Why you should design for a worst case scenario

Disaster proof your critical infrastructure

If you live in an earthquake zone, it’s important to engineer buildings to survive an earthquake. You don’t know when an earthquake will happen, or where exactly, or how big it’s going to be, but you know that it will happen at some point during the lifetime of the building. And the consequences of not earthquake proofing can be deadly.

The same goes for your critical network infrastructure. At some point, some part of your network will go down. The consequences are not usually deadly, but it can feel that way when it’s happening to you.

Maybe there will be a major power outage in your area.

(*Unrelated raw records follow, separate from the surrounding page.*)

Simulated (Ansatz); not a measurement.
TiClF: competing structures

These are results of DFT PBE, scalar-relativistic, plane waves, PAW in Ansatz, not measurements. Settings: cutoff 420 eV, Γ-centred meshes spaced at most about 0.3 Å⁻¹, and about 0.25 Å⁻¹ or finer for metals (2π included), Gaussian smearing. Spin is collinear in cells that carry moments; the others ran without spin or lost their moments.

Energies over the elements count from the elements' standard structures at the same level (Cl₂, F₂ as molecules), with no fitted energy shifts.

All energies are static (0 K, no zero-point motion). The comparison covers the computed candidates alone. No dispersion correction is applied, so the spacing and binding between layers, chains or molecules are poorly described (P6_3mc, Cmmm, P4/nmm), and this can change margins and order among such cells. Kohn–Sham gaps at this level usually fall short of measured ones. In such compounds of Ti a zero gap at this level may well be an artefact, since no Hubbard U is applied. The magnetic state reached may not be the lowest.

Maybe a junior sysadmin will type the wrong thing into a terminal window in a moment of inattention.

Maybe an OS upgrade will break some library dependencies.

Maybe a ransomware attack will hold your data hostage.

Maybe a file somewhere will become corrupted.

Maybe someone will accidentally unplug the wrong thing in the server room.

You don’t know what will happen, or how bad it will be. But you know it will happen. If you think that it won’t happen to you, stay in the business for a few more years.

When you are designing your RADIUS infrastructure, you should consider:

How bad would it be for your business if people couldn’t get onto the network?

For most businesses, the answer is somewhere between “really bad” and “catastrophic”.

The good news is that with just a little bit of planning and forethought, you can design your system to be a lot more resilient to failures.

Most of these solutions don’t cost anything other than some extra hardware and some additional disk space. In our experience, the upfront investment in this infrastructure pales in comparison to what you can expect to pay in emergency rates for network specialists when disaster strikes. Not to mention the loss to your business and reputation when your network goes down.

Disaster-proof your RADIUS infrastructure

1) Put your RADIUS server on a virtual machine - by itself. When something goes wrong, all you have to do is revert to a previous snapshot and be up and running again in a few minutes. Using a VM for your RADIUS server is incredibly easy to do and has virtually no downside.  

2) Give your RADIUS server enough resources to withstand unexpected surges in demand. In most organizations, the volume of authentication requests happens in a fairly predictable pattern - until something bad happens and your network goes down. When you bring your network back up, all your users will try to authenticate at the same time. If you haven’t sufficiently resourced your RADIUS server, this can bring your network down again. As a rule of thumb, we recommend limiting the RADIUS VM at no more than 5-10% CPU usage in the “normal” case. Any less than that, and there might not be enough room to deal with spikes in traffic.

3) Put your databases on separate hardware from your RADIUS server. Separate hardware for separate components means that a single hardware failure will be less catastrophic. Maintaining dedicated RADIUS hardware also means that authentication performance won’t be affected by resource-heavy database queries.

4) In multi-site systems, secondary RADIUS servers should be simple clones of the primary one. When RADIUS policies and configuration files are cloned across all sites, a RADIUS server failure at any given satellite location is almost trivial to recover from. A new server can simply be cloned again from the primary RADIUS server within minutes. See our design blueprint for multi-site RADIUS systems for more detail.

5) In multi-site systems, consider deploying two primary instances of the database. Losing access to the database is generally a catastrophic failure for your network. Our recommended design strategy to ensure redundancy for this critical component is to deploy two primary instances of your database. Bear in mind that some up-front engineering effort will be required to ensure that the two primary instances are kept in sync. However, the extra network resilience (and peace of mind!) gained by providing database redundancy far outweighs this additional effort.

By following these simple design best practices, you will set up your network infrastructure to recover much more quickly from unexpected failures, which are inevitable. None of these solutions are expensive in either time or money. It only requires some forethought and planning when initially configuring your RADIUS infrastructure.

Need more help?

Network RADIUS has been helping clients around the world design and deploy their RADIUS infrastructure for 20 years. We specialize in complex systems and have seen pretty much every variation and problem out there. If you want help from the people who wrote FreeRADIUS, contact us for a consultation.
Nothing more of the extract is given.